Our first set of experiments, described in Table 4, demonstrated improvements across all four baseline algorithms. The α parameter controls the degree of regularization. In Fig. 9, we plot the effect of regularization as a function of this parameter. Baseline algorithms which did not use pseudo-relevance feedback benefited from more aggressive regularization. The pseudo-relevance feedback baseline peaks when initial and regularized scores are more equally weighted.

Fig. 9

Performance as a function of amount of regularization. For each value of α, we selected the values for k and t maximizing mean average precision. A higher value for α results in more aggressive regularization. A low value of α recovers the original scores

One of the core assumptions behind our technique is the presence of an underlying manifold or lower-dimensional structure recovered by the graph. The number of neighbors (k) represents how much we trust the ambient affinity measure for this set of documents. If performance improves as we consider more neighbors, manifold methods seem less justified. In order to test this assumption, we evaluate performance as a function of the number of neighbors in Fig. 10. Across all algorithms and all distance measures, we notice a degradation in performance as more neighbors are considered. This occurs even in the presence of a soft nearest neighbor measure such as the diffusion kernel.

Fig. 10

Performance as a function of number of neighbors. For each value of k, we selected the value for α and t maximizing mean average precision. If we trust the distance metric, we would expect the performance to increase as we increase the number of neighbors

7.2 Regularizing TREC ad hoc retrieval track scores

Our detailed experiments demonstrated the improvement of performance achieved by regularizing three strong baselines. We were also interested in the performance over a wide variety of initial retrieval algorithms. We present results for regularizing the TREC Ad Hoc submissions in Figs. 11 and 12 using cosine similarity.⁶ Although regularization on average produces improvements, there are a handful of runs for which performance is significantly degraded. This reduction in performance may be the result of an unoptimized k parameter. Improvements are consistent across collections and languages.

Fig. 11

Improvement in mean average precision for TREC query-based retrieval tracks. Each point represents a competing run. The horizontal axis indicates the original mean average precision for this run. The vertical axis indicates the mean average precision of the regularization run. Red points indicate an improvement; blue points indicate degradations

Fig. 12

Improvement in mean average precision for TREC query-based retrieval tracks. Each point represents a competing run. The horizontal axis indicates the original mean average precision for this run. The vertical axis indicates the mean average precision of the regularization run. Red points indicate an improvement; blue points indicate degradations

8 Discussion

We proposed score regularization as a generic post-processing procedure for improving the performance of arbitrary score functions. The results in Figs. 11 and 12 provide evidence that existing retrieval algorithms can benefit from regularization.

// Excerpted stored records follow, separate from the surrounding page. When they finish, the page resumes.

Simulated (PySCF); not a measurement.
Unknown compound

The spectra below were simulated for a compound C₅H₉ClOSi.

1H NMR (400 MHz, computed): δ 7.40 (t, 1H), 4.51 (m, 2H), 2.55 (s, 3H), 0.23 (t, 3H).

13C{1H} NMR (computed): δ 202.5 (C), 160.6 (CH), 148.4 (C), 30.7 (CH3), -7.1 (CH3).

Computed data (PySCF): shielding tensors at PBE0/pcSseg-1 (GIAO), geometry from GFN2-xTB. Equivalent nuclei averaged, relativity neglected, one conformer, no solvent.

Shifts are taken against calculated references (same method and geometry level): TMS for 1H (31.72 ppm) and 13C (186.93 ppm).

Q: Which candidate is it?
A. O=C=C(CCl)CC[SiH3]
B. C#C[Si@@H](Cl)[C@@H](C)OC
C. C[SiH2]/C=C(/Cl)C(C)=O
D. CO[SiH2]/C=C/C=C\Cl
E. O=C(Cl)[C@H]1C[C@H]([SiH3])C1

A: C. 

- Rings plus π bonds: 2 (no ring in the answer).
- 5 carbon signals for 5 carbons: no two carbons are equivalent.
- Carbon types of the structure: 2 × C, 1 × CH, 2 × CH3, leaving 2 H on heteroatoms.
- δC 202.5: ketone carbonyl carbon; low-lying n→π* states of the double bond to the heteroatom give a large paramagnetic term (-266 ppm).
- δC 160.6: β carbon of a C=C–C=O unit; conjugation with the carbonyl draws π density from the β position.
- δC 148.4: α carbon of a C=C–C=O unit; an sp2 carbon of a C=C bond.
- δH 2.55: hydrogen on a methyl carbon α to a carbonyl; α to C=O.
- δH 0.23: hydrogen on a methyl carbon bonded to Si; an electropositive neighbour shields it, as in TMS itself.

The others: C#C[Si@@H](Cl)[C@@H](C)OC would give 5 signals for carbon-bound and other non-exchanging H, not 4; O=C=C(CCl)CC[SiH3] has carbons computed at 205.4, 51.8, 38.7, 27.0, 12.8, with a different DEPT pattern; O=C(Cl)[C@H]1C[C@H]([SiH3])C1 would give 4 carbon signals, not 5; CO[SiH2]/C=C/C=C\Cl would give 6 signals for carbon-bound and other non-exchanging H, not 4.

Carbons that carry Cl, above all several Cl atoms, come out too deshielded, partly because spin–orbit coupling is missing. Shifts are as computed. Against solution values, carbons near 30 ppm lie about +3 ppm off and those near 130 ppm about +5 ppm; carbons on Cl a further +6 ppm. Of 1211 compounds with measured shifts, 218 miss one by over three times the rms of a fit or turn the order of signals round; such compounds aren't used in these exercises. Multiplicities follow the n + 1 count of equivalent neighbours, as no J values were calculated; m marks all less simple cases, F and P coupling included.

We see the benefits in Table 4 when considering several different baselines. However, we can also inspect the improvement in performance as a function of the number of documents being regularized \((\tilde{n})\). In Fig. 13, we notice that performance improves and then plateaus. Though regularization helps both Okapi and QL, the improvement is never comparable to performing pseudo-relevance feedback. This means that despite there being theoretical similarities between regularization and pseudo-relevance feedback, there is a strength in the second retrieval missing in regularization. Nevertheless, our strong single-retrieval algorithm, dependence models, achieves performance comparable to relevance models when regularized.

Fig. 13

Performance as a function of number of documents used for regularization. For each value of \(\tilde{n}\), we selected the values for α, k and t maximizing mean average precision. A higher value for \(\tilde{n}\) considers more documents in the regularization

The results in Figs. 8 and 10 suggest that the construction of the diffusion operator is sometimes important for regularization efficacy. Since there are a variety of methods for constructing affinity and diffusion geometries, we believe that this should inspire a formal study and comparison of various proposals.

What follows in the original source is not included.